Young Cultivator Merit Badge: Table Talk, Beginner Level

The adorable, always humorous MBA Jane is my way of honoring our Sisterhood Merit Badge program, now with 7,387 dues-paying members who have earned an amazing number of merit badges so far—10,656 total! Take it away, MBA Jane!!! ~MaryJane 

Wondering who I am? I’m Merit Badge Awardee Jane (MBA Jane for short). In my former life

For this week’s Farm Kitchen/Table Talk Beginner Level Young Cultivator Merit Badge, I gave Nora the job of setting her family’s table each night.*

This posed a couple of problems, the first being that they rarely sat down to dinner together. Between sports practices and late nights at the office and different hungry bellies, it just wasn’t happening enough to make setting a table worth it. I pictured their dining room table looking like something out of Miss Havisham’s house … great for a Halloween scene, but not so inspiring for family life.

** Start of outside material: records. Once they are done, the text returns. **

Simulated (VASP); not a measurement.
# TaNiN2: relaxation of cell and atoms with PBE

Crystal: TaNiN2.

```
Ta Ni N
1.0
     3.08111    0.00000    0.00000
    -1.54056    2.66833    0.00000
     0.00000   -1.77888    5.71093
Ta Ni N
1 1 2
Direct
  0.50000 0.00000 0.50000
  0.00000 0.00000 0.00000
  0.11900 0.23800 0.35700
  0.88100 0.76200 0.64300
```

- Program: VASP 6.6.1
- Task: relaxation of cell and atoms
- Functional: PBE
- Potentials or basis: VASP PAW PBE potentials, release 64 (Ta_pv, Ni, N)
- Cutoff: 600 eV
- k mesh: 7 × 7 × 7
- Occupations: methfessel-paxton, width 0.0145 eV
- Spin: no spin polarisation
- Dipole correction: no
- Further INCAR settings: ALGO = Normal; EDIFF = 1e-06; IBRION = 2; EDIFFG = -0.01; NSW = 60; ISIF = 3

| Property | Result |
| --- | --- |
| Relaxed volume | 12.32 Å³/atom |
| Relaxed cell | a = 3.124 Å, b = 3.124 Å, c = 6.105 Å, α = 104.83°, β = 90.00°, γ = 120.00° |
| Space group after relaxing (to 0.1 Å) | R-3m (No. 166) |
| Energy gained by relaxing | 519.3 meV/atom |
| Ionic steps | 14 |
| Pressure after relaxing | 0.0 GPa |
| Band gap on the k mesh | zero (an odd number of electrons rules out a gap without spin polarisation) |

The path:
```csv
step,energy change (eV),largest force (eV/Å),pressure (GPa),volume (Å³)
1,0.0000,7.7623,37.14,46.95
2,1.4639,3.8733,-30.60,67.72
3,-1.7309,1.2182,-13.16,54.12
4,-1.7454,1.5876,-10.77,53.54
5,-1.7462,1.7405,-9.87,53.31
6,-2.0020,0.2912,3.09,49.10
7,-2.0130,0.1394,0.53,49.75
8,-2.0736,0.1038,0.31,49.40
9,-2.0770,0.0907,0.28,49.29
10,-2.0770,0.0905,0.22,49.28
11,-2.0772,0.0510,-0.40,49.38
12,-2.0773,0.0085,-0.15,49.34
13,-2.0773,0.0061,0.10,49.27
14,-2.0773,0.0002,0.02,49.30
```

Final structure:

So I took Mr. and Mrs. Nora’s Parents out back and gave them a stern talking to. They promised to rearrange their schedules to accommodate seven nights in a row of family dinner.

Nora and I got crackin’.

photo by Alexandra Constantin via Wikimedia Commons

First, we went through the kitchen, looking for little-used dishes. We figured this was a special week, so no holds barred! We got out the good stuff, that’s usually only reserved for holidays, plus some even perkier perks: things like cloth napkins (we attempted some fancy folding, but evidently we need a whole ‘nother merit badge for that), tablecloths, wine goblets for ice water, and even a nifty candlestick holder, complete with candles. Who doesn’t love a candlelit dinner, am I right? You know I am.

It turns out our little experiment was a big hit. The whole family loved the atmosphere so much that the seven days flew by and extended into nine. Nora got even more creative and began making homemade placecards and even menus. Then, she picked themes for her dining-room restaurant: barbeque night complete with a picnic style on the floor, Italian night with a checkered tablecloth and background opera music (reenacting the spaghetti scene from Lady and the Tramp was a must), and a breakfast-for-dinner night where she required everyone to dress in pajamas for their pancake supper.

After the nine nights of feasting, they must have realized how sad I was to be missing out (I think they saw me peeking through the front window) and they let me in for night #10. Too bad it was Chinese night—I was nearly impaled by a chopstick. But, no matter.

Life went back to almost normal for Nora’s family, and family dinner nights aren’t every single night anymore, but they are a minimum of two nights per week now. Hey, that’s two nights for everyone to look forward to—and two nights I don’t have to set my own table. Voila!

*Note: To earn this Young Cultivator Badge, your youngster only has to set the table one night per week for a month. Nora and I just like overachieving.

  1. BB king says:

    Ah some civilization! No one sits down to eat together anymore much less with silverware, real china plates and goblets ( forsooth!) I grew up in the south and my mother was a true southern belle so all meals were actually very formal- real silver, real good china, ofcourse cloth napkins ( with silver napkin rings- but the European style -you use the big ole napkin all week unless you really made a mess of it- you had your own napkin ring too ) and last but not least real linen tablecloths. Good fine lacy ones, like the ones you saw on Downton Abbey. I kinda miss all that and I can pull it all off in a pinch if needs be. Lordy I stlll have many linens from the family, But alas ,I live alone with 3 cats and uh, not such a formal lifestyle. But I do use real china( funky vintage 50s plates ) and real crystal. Enjoy your family get togethers Nora – it will be what you remember all your life

  2. Winnie Nielsen says:

    I remember learning about how to set a table in Girl Scouts when we worked on several cooking badges. At the time, it was fun making the place settings all fixed up special. One of my regular chores was setting the table every evening for dinner for the family. We had a big crowd for many years and I got a lot of practice. Right out of college, I got a waitress job at a local southern style restaurant so I got a ton of experience setting tables there! It is a good skill and when using colors and creativity, it makes a meal feel special. I am glad that the Young Cultivators are still learning these traditional home skills because they do make a difference.

  3. Karlyne says:

    I recently mentioned to a friend, “Why would anyone put carpet in a dining room?!”, and he said, “Well, nobody uses it for eating in, anymore, right?” What a sad commentary! But I was able to assure him that we do sit down at the table for lots of meals – and, preferably, not over carpet.

  4. Krista says:

    I am proud to say that we have family dinner every night! We even put the baby in the high chair and scoot him up to the table. Since the boys are still so young we are just fine using our not so fancy plates and plastic plates for them. One day we will break out the nice dinner plates. Until then I think I will teach the boys to set the table with our daily plates.